Why Limited Data Plans Are Doomed To Fail
I was reading a study from Chadwick Martin Bailey and iModerate Research Technologies about smartphones and mobile data plans (warning: PDF link). While people are really interested in smartphones, people aren’t really thinking about the data plans that go with them.
The operators (at least ones in North America) like to sell things in buckets. A certain number of text messages. A certain number of voice minutes. Mere mortal understand these things and can make rational decisions about how many of each they want.
Data is different. It used to be that most of the US operators sold it “unlimited” (or at least unmetered). Now they are making it more like the voice and text messages: a certain amount of megabytes (or gigabytes).
Many people likely to read this blog post have a vague idea of what a megabyte or gigabyte represents. The unwashed masses, however, have no clue what any of this means, nor do they want to. They just want to do their thing.
AT&T, to their credit, has a Data Calculator on their web site that will allow you to estimate how much data you need to purchase, given various activities on your mobile phone.

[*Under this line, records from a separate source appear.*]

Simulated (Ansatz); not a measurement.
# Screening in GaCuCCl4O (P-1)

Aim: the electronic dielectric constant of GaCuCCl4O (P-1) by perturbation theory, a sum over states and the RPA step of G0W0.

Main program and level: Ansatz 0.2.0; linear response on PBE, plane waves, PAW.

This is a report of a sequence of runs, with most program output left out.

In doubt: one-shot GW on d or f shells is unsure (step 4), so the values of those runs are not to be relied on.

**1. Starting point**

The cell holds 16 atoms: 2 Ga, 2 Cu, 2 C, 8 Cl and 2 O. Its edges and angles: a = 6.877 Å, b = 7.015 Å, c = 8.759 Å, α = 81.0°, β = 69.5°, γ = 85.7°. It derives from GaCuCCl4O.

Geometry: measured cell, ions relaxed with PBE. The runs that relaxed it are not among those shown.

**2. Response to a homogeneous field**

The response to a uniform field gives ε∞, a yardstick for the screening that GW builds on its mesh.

It’s still way too complex. To me, the correct answer is simple: tier it the way cable operators do. By the amount of speed you’re supposed to get. That’s not a perfect way, either, especially given how some complain about not getting their top speed. I’m sure there will be a lot more of those kind of complaints on mobile broadband.
It is, however, something non-technical people can wrap their head around and operators can easily differentiate. Without complicated “calculators.” Until data plans are based on something people can actually understand, the value is clearly understood, and the prices are more reasonable, people aren’t going to buy.